DDR has filed a registration statement on Form S-4, containing a joint proxy statement/prospectus and other relevant documents, with the SEC concerning the proposed merger between DDR and JDN. YOU ARE URGED TO READ THE REGISTRATION STATEMENT CONTAINING THE JOINT PROXY STATEMENT/PROSPECTUS AND ANY OTHER RELEVANT DOCUMENTS FILED OR THAT WILL BE FILED WITH THE SEC WHEN THEY BECOME AVAILABLE BECAUSE THEY WILL CONTAIN IMPORTANT INFORMATION ABOUT DDR, JDN AND THE MERGER. You may obtain the registration statement containing the joint proxy statement/prospectus and other documents free of charge at the SEC’s web site, www.sec.gov. In addition, you may obtain documents filed with the SEC by DDR free of charge by requesting them in writing from DDR Investor Relations, 3300 Enterprise Parkway, Beachwood, Ohio 44122, telephone: (216) 755-5500. You may obtain documents filed with the SEC by JDN free of charge by requesting them in writing from JDN Investor Relations, 359 East Paces Ferry Road, Suite 400, Atlanta, Georgia 30305, telephone: (404) 262-3252.

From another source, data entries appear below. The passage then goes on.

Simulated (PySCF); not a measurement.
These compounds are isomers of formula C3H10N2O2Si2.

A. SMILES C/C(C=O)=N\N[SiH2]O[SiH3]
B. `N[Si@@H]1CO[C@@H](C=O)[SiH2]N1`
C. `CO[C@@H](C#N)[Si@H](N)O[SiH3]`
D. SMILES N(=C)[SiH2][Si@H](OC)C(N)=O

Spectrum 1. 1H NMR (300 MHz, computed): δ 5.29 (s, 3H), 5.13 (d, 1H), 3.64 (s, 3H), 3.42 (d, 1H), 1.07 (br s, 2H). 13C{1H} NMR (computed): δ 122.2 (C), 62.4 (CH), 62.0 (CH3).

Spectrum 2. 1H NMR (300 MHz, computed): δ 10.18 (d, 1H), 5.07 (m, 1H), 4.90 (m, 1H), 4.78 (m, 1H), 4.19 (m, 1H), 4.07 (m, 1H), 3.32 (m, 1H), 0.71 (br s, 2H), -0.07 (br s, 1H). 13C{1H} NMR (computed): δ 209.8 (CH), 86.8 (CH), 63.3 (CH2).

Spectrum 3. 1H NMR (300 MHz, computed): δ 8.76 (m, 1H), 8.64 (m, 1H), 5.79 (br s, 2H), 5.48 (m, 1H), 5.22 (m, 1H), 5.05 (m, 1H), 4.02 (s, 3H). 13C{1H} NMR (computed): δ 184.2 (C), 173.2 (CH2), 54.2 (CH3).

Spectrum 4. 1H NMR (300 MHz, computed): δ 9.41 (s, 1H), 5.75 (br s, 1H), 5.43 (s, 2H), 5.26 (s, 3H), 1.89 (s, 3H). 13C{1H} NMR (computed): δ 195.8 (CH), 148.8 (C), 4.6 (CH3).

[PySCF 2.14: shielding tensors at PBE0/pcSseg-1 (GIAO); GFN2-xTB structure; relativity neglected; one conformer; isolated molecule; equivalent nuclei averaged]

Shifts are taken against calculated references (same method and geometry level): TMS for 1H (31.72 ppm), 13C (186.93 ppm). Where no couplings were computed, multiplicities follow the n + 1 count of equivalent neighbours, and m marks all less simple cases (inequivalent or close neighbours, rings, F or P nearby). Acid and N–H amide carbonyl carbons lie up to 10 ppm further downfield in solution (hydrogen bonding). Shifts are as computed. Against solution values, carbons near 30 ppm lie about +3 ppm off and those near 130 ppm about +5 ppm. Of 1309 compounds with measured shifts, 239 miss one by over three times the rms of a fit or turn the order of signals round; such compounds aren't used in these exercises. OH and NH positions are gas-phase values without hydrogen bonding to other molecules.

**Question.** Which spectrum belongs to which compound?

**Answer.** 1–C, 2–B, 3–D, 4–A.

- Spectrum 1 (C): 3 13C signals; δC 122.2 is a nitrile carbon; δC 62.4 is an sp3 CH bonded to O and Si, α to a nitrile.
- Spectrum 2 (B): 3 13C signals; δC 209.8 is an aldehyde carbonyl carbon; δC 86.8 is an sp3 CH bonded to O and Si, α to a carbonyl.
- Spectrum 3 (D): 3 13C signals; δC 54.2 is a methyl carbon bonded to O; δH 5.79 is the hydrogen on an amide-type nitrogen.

DDR and JDN, and their respective directors and executive officers and other members of their management and employees, may be deemed to be participants in the solicitation of proxies from the stockholders of DDR and JDN in connection with the merger. Information about the directors and executive officers of DDR and their ownership of DDR shares is set forth in the proxy statement for DDR’s 2002 annual meeting of shareholders. Information about the directors and executive officers of JDN and their ownership of JDN stock is set forth in the proxy statement for JDN’s 2002 annual meeting of stockholders. Investors may obtain additional information regarding the interests of such participants by reading the joint proxy statement/prospectus.